NZDUSD is one of the most interesting pairs as it has a story to tell and clear scenarios for trading. Our analysis focuses mainly on short-term and medium term trading and provides recommendations for trading the pair given the possible scenarios.
On the short term, the pair is moving in a clear upward trend; it is moving above its 50-MA and an upward trend-line connecting its last two troughs in June and Mid-July. However, it is testing this trend line after its fail to test a major resistance level at 0.7500, which comes from the upper boundary of medium-term upward trading channel and the round number 0.7500. Two possible scenarios are possible at the current moment, one of them is more favorable. The first is to witness a rebound off the current level to rally again and test the last peak near 0.7500. Forex traders see a test on upward trend-lines like the one we have as an opportunity to long the pairs but the entry level differs from one trader to another as It depends on your risk tolerance! If you are risk averse, it would be better to wait till the pair test and rebound of both the upward trend-line and its 50-MA. The long position then would be favorable with a target near the last peak and its major resistance level at 0.7500 and with stop loss level below 0.7180. If you are risk lover, it would be better to jump in and trade the pair as it hovers above the trend-line.
The second scenario is where the first scenario goes wrong. What if the pair violates the upward trend-line? If you have already longed the pair, you should keep the position as long as the pair hold above the support zone 0.7180-0.7150. Trading below this zone would signal a change in the current short-term trend and traders would be advised to cut losses. In this scenario, the pair would be expected to decline and test the lower boundary of the medium-term trading channel, near support level 0.7000. It is possible to start shorting the pair if it gives a clear signal of violation for the upward trend line. The stop loss level would be above the trend-line, near 0.7270.
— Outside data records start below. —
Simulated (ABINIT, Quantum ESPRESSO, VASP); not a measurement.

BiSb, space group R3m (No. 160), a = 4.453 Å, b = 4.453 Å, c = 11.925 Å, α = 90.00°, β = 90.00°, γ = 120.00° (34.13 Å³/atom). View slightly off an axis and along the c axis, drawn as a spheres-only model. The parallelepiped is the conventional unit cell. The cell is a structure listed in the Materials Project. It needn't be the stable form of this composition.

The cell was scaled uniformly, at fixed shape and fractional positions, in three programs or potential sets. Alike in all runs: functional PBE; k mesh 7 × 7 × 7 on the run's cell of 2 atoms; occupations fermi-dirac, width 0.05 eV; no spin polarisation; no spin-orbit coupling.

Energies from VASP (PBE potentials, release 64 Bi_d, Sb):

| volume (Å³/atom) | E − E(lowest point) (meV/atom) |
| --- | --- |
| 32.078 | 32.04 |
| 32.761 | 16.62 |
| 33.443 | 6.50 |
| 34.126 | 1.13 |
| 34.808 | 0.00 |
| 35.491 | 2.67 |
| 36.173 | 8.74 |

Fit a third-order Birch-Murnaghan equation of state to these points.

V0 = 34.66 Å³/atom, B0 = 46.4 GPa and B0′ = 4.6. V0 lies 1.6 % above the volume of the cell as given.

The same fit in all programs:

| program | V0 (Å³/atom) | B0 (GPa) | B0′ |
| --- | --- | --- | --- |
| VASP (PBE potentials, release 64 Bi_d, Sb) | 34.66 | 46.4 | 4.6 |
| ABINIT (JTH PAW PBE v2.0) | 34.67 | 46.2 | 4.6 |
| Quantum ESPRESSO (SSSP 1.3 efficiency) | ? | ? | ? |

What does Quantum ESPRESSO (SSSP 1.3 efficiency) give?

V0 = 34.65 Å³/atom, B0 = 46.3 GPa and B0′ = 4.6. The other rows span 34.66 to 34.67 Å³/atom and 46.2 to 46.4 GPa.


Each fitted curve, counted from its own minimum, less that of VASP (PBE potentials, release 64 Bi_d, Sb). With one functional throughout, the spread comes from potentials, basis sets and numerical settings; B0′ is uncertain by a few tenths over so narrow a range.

The second part in our analysis would be for the medium term traders. The pair is trading in a medium-term upward trading channel that has started since mid-January 2016. In this channel the pair managed to test the upper boundary three times, in June, July and lately the last peak near 0.7500. It also tested the lower boundary once in late may to form a trough near support level 0.6700. Medium-term traders should have closed the long positions in the last test on the upper boundary of the trading channel. If not, they are advised to wait and see the price action near the short-term trend-line. A rebound off this line would give them a better chance to load off their positions on the way to the aforementioned resistance level. In the case of violation of the trend-line. It is advised to close long positions after confirmation. The next weekly chart gives as a better picture of the medium-term outlook of the pair. As shown, on the long-term, the stock is recovering of sharp decline that pushed it down from 0.8800 to 0.6200. the pair retraced part of this sharp decline moving in the aforementioned upward trading channel till it reached the resistance level 0.7500. Even though there are no clear signs that the retracement movement is over, the pair is expected to be trapped between its 50-MA and resistance level 0.7500. Medium-term traders could trade this range on condition that they have tight stop loss levels.
In the case of breaking this range, the outlook for the pair would change dramatically on the long-term level. The downward breakout of this range would indicate that the long-term down trend is still intact and the pair is heading downward again toward its last bottom near 0.6200. A confirmation for this scenario is to violate support zone 0.6900-0.7000. On the other hand, the upward breakout of the trading channel and resistance level 0.7500 would indicate strength in the pair and would suggest an upcoming rally in the pair that could push it as far as 0.8000 or 0.8000 (on the long-term). Which scenario is more plausible? The first one has more weight for several reasons. First, it is more likely to witness a slow setup after a sharp decline that is why it is more likely to see a sideway or not so steep upward move in the pair before reversing the long-term downward trend. Secondly, the pair is not supported by momentum: RSI is not showing any signs of trend reversal or continuation on the medium-term. Finally, the fact that the pair has approached the upper boundary of the trading channel several times and the selling pressures appear and put more weight on the pair suggest that it is still not the right time to say there is a change in the outlook.
In short, the pair in the short-term has clear scenarios to trade and act upon: buy on a rebound and cut losses below the trend-line. On the medium-term, it is trading in critical levels and forex traders should pay more attention for price actions near resistance and support levels because any violation would not only signal a change in medium-term trading but on long-term as well.